Carlos Martin Garcia
About works of Eunah Hong
When Eunah Hong moved to Germany from South Korea in 2007, she was primarily attracted by the role of artistic creativity in everyday life; in this move, she above all saw the possibility of taking a position. Since then, with the systemic crisis of models established in the past century, the role of the individual in the public sphere and loyalty to institutions that once represented and controlled that public sphere have been profoundly transformed. The numerous anti-authoritarian public demonstrations that have taken place across various latitudes on the planet over the past five years have changed forever the uses of space and shaped a new perception of the commons. Hong’s painting, in terms of its most immediate impression, its origins in photography, reveals such collective gestures of protest as the fractal image of a great common premise. Demonstrations, central in this group of works, does not present itself as a case method, but reflects a transnational phenomenon that, in a striking manner, the artist points out in two peripheral zones: the southern part of the European Union, where a southern resistance is forming to a Germany encapsulated in the protection of neo-liberal economic policies, and South Korea, which represents the paradigm of Asian democracy when seen in contrast to its northern neighbor. Particular cases, yet identical strategies have entailed a degree of universal equation of protest that unifies and empowers discourses that are often disconnected, but also risks the specificity of each case.
Participating in these various kinds of protest altered Hong’s position in her own existence and in her pictorial work, which reveals a path towards investigating the current role of the masses, be it in the individual activities of the demonstrators, or, in the series Mixings, in the positions of the tourists who stroll about harmlessly on one of the patios at the Alhambra or among the customers in a Korean market appearing entirely natural before the Munich station of Feldmoching, alien to their new placement. In all of these, Hong dilutes the identity of the subjects by transferring, with an intentional imprecision, the photographic trace from the paper in color outlines, saturated to the point of making them maintain their individuality, despite losing their individual traits. Like a rough sketch, where a certain degree of distillation of detail and abstraction can be perceived, the previous work on paper situates her paintings between a documentary chronicle and the fantasmatic air of a frozen televisual image. This tactic is radicalized in a recent piece dedicated to demonstrations in front of the grounds of Seoul’s Blue House, the seat of the South Korean head of state. In her prior drawings, the mass remained reduced to a vague layer by way of the rapid lines of the ballpoint pen that seem to negate the human presence to the point of converting it into a mere plane of landscape that converts the signs into an ornament, an illegible sign. Hong shows herself to be aware of the responsibility of posing an abstract question, perhaps universalizable, taking concrete situations as a point of departure: the same that placed on the participants of a protest while in a collective voice. This gesture allows the memory of the protests against the massacre of Gwangju, which took place in South Korea in 1980, to seem no less evocative than recent struggles against the vortex of power represented by the Troika.

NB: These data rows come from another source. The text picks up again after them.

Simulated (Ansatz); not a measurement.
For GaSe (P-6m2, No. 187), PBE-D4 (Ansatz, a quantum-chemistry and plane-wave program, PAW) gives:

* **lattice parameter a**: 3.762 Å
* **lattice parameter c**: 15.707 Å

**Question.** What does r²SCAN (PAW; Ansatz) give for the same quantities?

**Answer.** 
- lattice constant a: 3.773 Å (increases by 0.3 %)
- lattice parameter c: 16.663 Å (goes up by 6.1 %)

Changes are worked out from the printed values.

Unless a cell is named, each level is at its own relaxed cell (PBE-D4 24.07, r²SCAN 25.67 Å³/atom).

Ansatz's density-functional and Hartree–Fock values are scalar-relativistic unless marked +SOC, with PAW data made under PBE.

The most radical form in which Hong materializes this equating of experience in various locales and periods is bilocation: an imaginary or paranormal phenomenon, a creative strategy or literary trope by which the subject is situated simultaneously in two distinct places. This dual experience is a characteristic of the experience of the migrant, the subject that has at least two experiences of territory at the same time. Such a strategy, revealing of the possibilities of a multiple identity, results in a gesture of resistance in a present marked by national reaffirmations and identitarian debates that recall the panorama of the 1980s, or, perhaps even more disturbingly, the 1930s. Using layers that connect remote locations in a suggestive or unsettling manner, remote places where each space functions as a glaze over the preceding, or like a photographic overexposure in which no spatial or temporal hierarchy seems to exist among the distinct planes: indicating the artist’s possibility of maintaining a double position in the public setting, perhaps waiting for others: “I continue working until the layer is occupied by ideas,” Hong assures, as seems to be confirmed before a pile of precarious façades, a mass of anthropomorphic figures flying over city congested with traffic, or a view of Seoul that, by way of overexposure, seems to be reduced to rubble. Emissions of information that are superimposed, grids that obscure just as they reveal, or glazes that embrace unexpected combinations reflect the bilocal existence like the experience of migration, situated between yearning and the future. This double sense of incapacity and possibility is what Hong captures in her experience of Europe during the crisis of the welfare state.
In this way, Eunah Hong’s painting combines an investigation of her own artistic means, the invitation to stop and alter the sequence of images generated by the media, a disturbing immediacy, and the survival of a forgotten aesthetic of a more critical pop. Not a pop art that celebrates the icons of consumerism, but a pop of opposition: one of analysis, simultaneously solemn, sharp, and bewildered, of the end of the world; a pop that takes a stand before the emergence of a mass society that today is transnational.